Lastly, NFPs almost always lack any sort of Wide Area Networking (WAN) connectivity between their office locations, and/or a Virtual Private Network (VPN) between their staff. In some cases, there is no real office and everyone works from home, or working from home is a large part of the way the NFP gets things done. Often, the network available to people in a NFP organization is the Internet. This means that Internet-based software, and particularly web-based software, is of singular importance to NFPs.
If an Internet-centric approach is to be successful, all potential software applications must be analyzed from the perspective of how Internet-aware they are. For example, a desktop conference registration database is useful, but not nearly as useful as one that allows many staff from their home offices to access a common database through the web.
In light of these unique constraints that are common to many NFPs--scarce revenue, lack of skilled IT staff, high turnover, and no common network--the only traditional benefit of F/LOSS that aligns with the needs of NFPs is the low cost. With regard to a lack of skilled IT staff, for instance, whether an application is F/LOSS or commercial software is completely irrelevant. What is especially relevant in a NFP context is support. The NOSI primer is correct that a real or perceived lack of support is a barrier in the adoption of F/LOSS, but what is equally important to appreciate is that support is a more fundamental issue for NFPs than for other kinds of organizations.
Technology Assistance Providers
Organizations like Freeform Solutions have emerged to provide support and assistance to NFP organizations. Sometimes called Technology Assistance Providers (TAPs), these organizations provide a variety of services to NFPs, often specializing in a certain kind of work. In some cases, TAPs are for-profit organizations, in other cases they are co-ops, collectives, or, as in the case of Freeform Solutions, they are NFPs themselves. The unifying factor is that they all seek to support NFPs in the use of OSS.

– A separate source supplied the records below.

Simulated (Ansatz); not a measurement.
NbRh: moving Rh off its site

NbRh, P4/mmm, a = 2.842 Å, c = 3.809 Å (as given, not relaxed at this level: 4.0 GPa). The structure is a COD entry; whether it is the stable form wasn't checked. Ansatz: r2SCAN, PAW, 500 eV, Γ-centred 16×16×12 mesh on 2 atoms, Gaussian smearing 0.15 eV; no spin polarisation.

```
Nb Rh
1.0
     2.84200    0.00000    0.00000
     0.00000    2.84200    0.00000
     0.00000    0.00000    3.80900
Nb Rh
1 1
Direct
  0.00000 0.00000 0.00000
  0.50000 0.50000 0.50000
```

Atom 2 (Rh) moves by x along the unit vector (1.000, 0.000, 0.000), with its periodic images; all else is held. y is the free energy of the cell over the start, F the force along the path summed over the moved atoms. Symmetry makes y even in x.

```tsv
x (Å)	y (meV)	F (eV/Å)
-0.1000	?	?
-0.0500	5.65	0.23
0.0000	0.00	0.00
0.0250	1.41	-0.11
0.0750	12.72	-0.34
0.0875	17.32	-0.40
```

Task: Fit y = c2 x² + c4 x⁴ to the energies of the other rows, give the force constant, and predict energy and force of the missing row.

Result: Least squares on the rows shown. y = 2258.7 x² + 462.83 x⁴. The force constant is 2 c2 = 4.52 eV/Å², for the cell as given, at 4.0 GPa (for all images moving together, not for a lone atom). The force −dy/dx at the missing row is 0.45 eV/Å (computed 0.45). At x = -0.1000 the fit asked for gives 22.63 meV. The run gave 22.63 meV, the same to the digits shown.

TAPs can help with support at all stages of using software. They are focused on understanding the F/LOSS landscape so they are familiar with the available software applications, and have expertise in installing and supporting them. Some TAPs are also capable of building or customizing particular applications, including niche ones.
At Freeform Solutions, a partnership approach has been found to be the most effective way to provide support. Because of the constraints NFPs operate under, they often do not know what they do not know. They are not only unaware of the available software options, but also of the nature of their problems from an IT perspective.
NFPs, within their domain of expertise, understand their problems and their needs. However, they lack the ability to translate those needs into prescribed software and IT solutions. When NFPs have particular software solutions in mind, it is just as often because someone heard something that sounded interesting, or they read a magazine article about a trend or buzzword, as it is because they have considered the problem space and the available solutions.
To address this, a TAP can closely partner with an organization to understand their needs from the inside out. A TAP that already knows the F/LOSS space and which fully understands an organization's needs can bridge the gap of understanding. In terms of addressing lifecycle support, a TAP with development expertise is uniquely positioned to provide the kind of reassurance for a F/LOSS application that a commercial development team can provide for commercial software. Just like Microsoft has its own programmers on staff, and IBM provides developers to support Linux and other F/LOSS projects, TAPs can provide some development resources to F/LOSS projects. This has many beneficial effects, including improving the TAPs' ability to provide lifecycle support for a client, as well as improving the success of the particular F/LOSS project, which in turn should attract more developers to that particular open source community, which in turn improves the lifecycle support generally available for that F/LOSS project.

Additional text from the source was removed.